Executive Summary:
When SQL Server reads data under both Read Uncommitted and Read Committed isolations, updates running during an index-order scan can result in reading the same row multiple times or skipping rows.
|
When SQL Server reads data under the Read
Uncommitted isolation while another process
is inserting data, read-consistency problems
can develop. I explained these problems in “SQL Server
Read-Consistency Problems, Part 1” and “SQL Server Read-Consistency
Problems, Part 2.” Under Read Uncommitted, when all index leaf
data needs to be scanned and the execution plan shows
Index Scan with Ordered: False, the storage engine might
use an allocation-order scan rather than an index-order
scan. In such a case, the reader might get the same row
twice or skip rows that existed when the scan started,
as a result of split operations in the index leaf involving
data movement. Under the Read Committed isolation or
higher, the storage engine opts for an index-order scan to
prevent those inconsistent reads (unless
the data can’t be changed—e.g., when
using TABLOCK or when the data
resides in a READ_ONLY file group
or database, where it’s “safe” to use an
allocation-order scan).
So, an index-order scan prevents
getting the same row twice or skipping
rows when insertions are running
during the read—but what about
updates running during the read? In
this article, I show that under both
Read Uncommitted and Read Committed
isolations, updates running
during an index-order scan can result
in reading the same row multiple times
or skipping rows.
Theory
To illustrate how you can get inconsistent
reads if updates are running
during an index-order scan, I use a
simple table called Employees with a
clustered index on the salary column. Run the code in
Listing 1 to create a sample database called testdb, and
within it a table called Employees with four rows. Notice
that the Employees table has a filler column that’s 2,500
bytes in size, meaning that a leaf page in the index will
accommodate no more than three rows. Because the table
has four rows, the clustered index leaf level currently has
two pages. The employees D, A, and C with the respective
salaries 1,000, 2,000, and 3,000 reside in the first page in
the index leaf level’s linked list, and employee B with the
salary 4,000 resides in the second page.
Suppose you need to query all rows in the Employees
table, and SQL Server’s storage engine uses an index-order
scan (reading the index leaf pages in linked list order). This
can be the result of a request for data sorted by salary,
or simply a request for all rows without an ORDER BY clause running under the Read Committed isolation or
higher when the storage engine opts for an index-order
scan to prevent inconsistent reads resulting from insertions.

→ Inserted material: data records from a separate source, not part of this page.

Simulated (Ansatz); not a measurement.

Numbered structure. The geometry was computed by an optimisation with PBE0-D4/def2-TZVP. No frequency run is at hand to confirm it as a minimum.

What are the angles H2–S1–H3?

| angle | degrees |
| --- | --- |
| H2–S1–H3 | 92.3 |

SQL Server can also use a partial-order scan at
the leaf level of the index when you ask for a range of
salaries.
But to simplify the explanation, suppose you query
all rows and SQL Server uses an index-order scan. If
you query the data under Read Uncommitted, no shared
locks are acquired during the read. If you query the data
under Read Committed, shared locks are acquired but
are released as soon as you’re done reading the resource
(i.e., the row or page, depending on the granularity of
lock SQL Server decided to acquire). In other words,
once your SELECT operation is done reading a row
under both Read Uncommitted and Read Committed, no
shared locks are held on the rows SQL Server read, even
if the read is still in progress. This means that while the
read is in progress, other processes can update rows that
were already read, as well as rows that the read hasn’t yet
reached.
Suppose that when your SELECT operation starts, it
reads the rows in the first page in the linked list, returning
employees D, A, and C with their respective salaries 1,000,
2,000, and 3,000. Before SQL Server reads the next page,
another process modifies the salary of employee D from
1,000 to 5,000. This update will cause the row to move
to the second page because of its new key value. Next,
the read moves to the second page, returning employee B
with the salary 4,000 but also employee D again with the
new salary 5,000. In other words, employee D is returned
twice, once with the salary 1,000 and once with the salary
5,000.
At this point employees A and C reside in the first
page (with salaries 2,000 and 3,000) and employees B
and D reside in the second page (with salaries 4,000 and
5,000). Suppose you start another SELECT operation.
SQL Server reads the first page, returning employees A
and C. Before SQL Server moves to the second page,
another process modifies the salary of employee D back
to 1,000, so the row moves from the second page to the
first page. Your read moves to the second page and finds
only employee B. So your query returns only employees
A, C, and B, skipping the row of employee D.
Proof
To prove that you can get a row for the same employee
twice and that you can skip an employee altogether, let’s
open two connections (call them connection 1 and connection
2). Then, run the code in Listing 2 in connection
1 and the code in Listing 3 in connection 2.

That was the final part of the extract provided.